Permanent Mission of Bangladesh to the United Nations

Text of Prepared Remarks

Thank you Simon. And thank you Minister Momen, Minister Tambadou for your leadership. It’s an honor to participate in this event with you both. As Simon mentioned, I am the President of the Global Justice Center, an international human rights organization dedicated to advancing gender equality through the rule of law. We combine legal analysis with strategic advocacy to ensure equal protection of the law for women and girls.

My organization has worked in Burma since 2005, largely on issues of justice and accountability, including for military-perpetrated sexual violence against ethnic women. As a result, we are all too familiar with the place we find ourselves in today: seeking to find ways to end to conflict and restore peace, break the cycle of impunity for horrific crimes perpetrated by the military against an ethnic minority, and a find path forward to true democratic transition in Burma.

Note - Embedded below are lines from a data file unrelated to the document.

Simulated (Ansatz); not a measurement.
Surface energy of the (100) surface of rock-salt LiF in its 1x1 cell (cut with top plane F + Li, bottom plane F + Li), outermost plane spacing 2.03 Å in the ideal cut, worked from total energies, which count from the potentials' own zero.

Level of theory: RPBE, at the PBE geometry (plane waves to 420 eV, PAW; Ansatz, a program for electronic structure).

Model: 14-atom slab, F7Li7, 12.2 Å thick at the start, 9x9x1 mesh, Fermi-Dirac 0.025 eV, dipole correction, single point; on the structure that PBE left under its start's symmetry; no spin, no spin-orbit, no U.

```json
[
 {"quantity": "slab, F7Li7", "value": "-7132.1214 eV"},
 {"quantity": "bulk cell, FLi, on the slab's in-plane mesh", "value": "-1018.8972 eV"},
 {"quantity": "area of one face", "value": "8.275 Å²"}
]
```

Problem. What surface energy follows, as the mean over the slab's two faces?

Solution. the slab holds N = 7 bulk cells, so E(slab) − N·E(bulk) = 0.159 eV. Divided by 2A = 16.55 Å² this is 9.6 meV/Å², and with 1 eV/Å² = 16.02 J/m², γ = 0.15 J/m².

And it’s this cyclical pattern of human rights abuses that informs my remarks today. Because if we are to truly find sustainable solutions to this crisis, our efforts, including around justice and accountability, must seek not only to address the immediate issues at hand, but also the structures and policies that allow the Burmese government and military to engage in systematic persecution and rampant human rights violations without consequences. And because my time is brief, I am going to focus on three key issues related to justice and accountability.

First, there must be a robust gender perspective at the heart of these efforts. Gender has consistently played a central role in the design and commission of the atrocities committed by the Tatmadaw against ethnic groups in Burma.

The military has long used rape as a weapon of war and oppression in its conflicts with ethnic groups, and in the clearance operations in Rakhine state, Rohingya women and girls were targeted for particularly brutal manners of killing, rape and sexual violence, and torture. Rape and sexual violence were widespread, pervasive, and often conducted in public. Many women reported being gang-raped, some by as many as eight perpetrators. 80% of the rapes documented by the FFM were gang rapes. These rapes were accompanied by other acts of violence, humiliation, and cruelty.

However,  gendered crimes and consequences were not limited to acts of sexual violence and rape. For example, Rohingya women and girls were often murdered by being burned alive or butchered with knives used for slaughtering animals—methods of killing that mirror the destruction of objects and property, demonstrating the Security Forces’ misogyny and deeply gendered conceptions of power.

It is precisely these acts that led the Myanmar FFM to conclude that sexual and gender-based violence was a hallmark of the Tatmadaw’s operations against the Rohingya, and demonstrates the military’s genocidal intent. There can be no true justice for the genocide of the Rohingya if acts of sexual and gender-based violence are not at the center of all accountability proceedings.

Second, justice and accountability are essential preconditions for resolution of the Rohingya crisis. Changing the Burmese government’s behavior to ensure the safe return of the Rohingya, dismantle the discriminatory laws and policies that justify and permit their persecution, and break the culture of impunity that pervades the country will require a multifaceted and concerted approach, engaging multiple forms of accountability, both of individuals and the state.

Looking first at individual criminal accountability, as those of us working on Burma have known for years, and as the FFM has emphasized, without significant structural reform, including to the Constitution, domestic accountability is not possible. This means that the international community must step up to enable processes that will hold criminally accountable those who–whether civilian or military–planned, participated in, or sanctioned crimes against the Rohingya.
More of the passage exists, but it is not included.